We just downloaded and installed the Kindle for iPhone app and you can color me impressed. Not only do you get – almost – the same reading experience you get on the Kindle this essentially opens to ebook market up in ways that could change the whole “reading a book” industry.
The download is free and opens a small window asking you for your Amazon account. We covered the original news on MobileCrunch.
It then brings up a screen showing the books in your archive and, most importantly, adds your iPhone to the Kindle download page. A few clicks later you’re reading your book.

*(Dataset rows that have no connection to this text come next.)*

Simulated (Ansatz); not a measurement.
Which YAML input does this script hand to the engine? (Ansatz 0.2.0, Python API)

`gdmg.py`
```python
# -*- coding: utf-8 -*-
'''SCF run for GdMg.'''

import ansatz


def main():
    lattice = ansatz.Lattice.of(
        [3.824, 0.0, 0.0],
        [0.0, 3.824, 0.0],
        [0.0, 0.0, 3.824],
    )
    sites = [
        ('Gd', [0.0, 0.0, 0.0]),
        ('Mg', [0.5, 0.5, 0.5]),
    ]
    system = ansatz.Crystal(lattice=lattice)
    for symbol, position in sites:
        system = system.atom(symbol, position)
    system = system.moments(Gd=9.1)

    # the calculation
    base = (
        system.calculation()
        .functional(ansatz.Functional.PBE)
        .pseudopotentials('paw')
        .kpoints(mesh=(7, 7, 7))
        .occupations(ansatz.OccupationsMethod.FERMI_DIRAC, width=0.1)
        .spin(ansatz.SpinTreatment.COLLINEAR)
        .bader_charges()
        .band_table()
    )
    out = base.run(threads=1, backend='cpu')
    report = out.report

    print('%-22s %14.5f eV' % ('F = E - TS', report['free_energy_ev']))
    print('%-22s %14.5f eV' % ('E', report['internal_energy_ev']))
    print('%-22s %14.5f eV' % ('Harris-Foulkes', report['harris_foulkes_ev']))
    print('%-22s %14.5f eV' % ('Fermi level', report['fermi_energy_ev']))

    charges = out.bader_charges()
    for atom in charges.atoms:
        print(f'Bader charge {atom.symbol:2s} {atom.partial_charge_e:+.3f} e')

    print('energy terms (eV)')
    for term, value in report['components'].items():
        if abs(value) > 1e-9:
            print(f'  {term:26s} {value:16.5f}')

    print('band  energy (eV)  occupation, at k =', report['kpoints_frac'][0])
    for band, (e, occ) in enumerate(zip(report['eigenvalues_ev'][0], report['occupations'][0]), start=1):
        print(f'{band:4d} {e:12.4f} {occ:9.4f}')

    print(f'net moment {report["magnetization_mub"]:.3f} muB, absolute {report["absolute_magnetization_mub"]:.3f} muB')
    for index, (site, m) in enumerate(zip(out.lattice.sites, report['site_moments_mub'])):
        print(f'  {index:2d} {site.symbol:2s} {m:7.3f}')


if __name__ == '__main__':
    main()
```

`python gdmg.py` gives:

You can scroll back and forth with one finger, add bookmarks, and jump to sections in the book. You can also sync your current page across different devices, which means you never lose your place.
Purchasing is hobbled by Apple’s messy EULA – you can’t sell third-party things through an app in an app store, thereby making an app store in the app store and causing a singularity that would destroy the iPhone and those in the general vicinity, and you can’t read newspapers and magazines. To purchase books you’re sent to Amazon on mobile Safari or back to your desktop.
This is a great step for ebooks. By opening the market to the 12 million or so iPhone users worldwide (provided you figure out how to download the app outside of the country, a proposition and have a US-based Amazon account, two propositions that should be solved within the hour by hackers). This isn’t working overseas yet – they probably have to get a special stamp from the Authors Guild and it’s taking months just to get Old Man Blount from his rocking chair to the little window in the Guild’s headquarters and then another few months to get a new stamp pad – but expect it to work internationally very soon.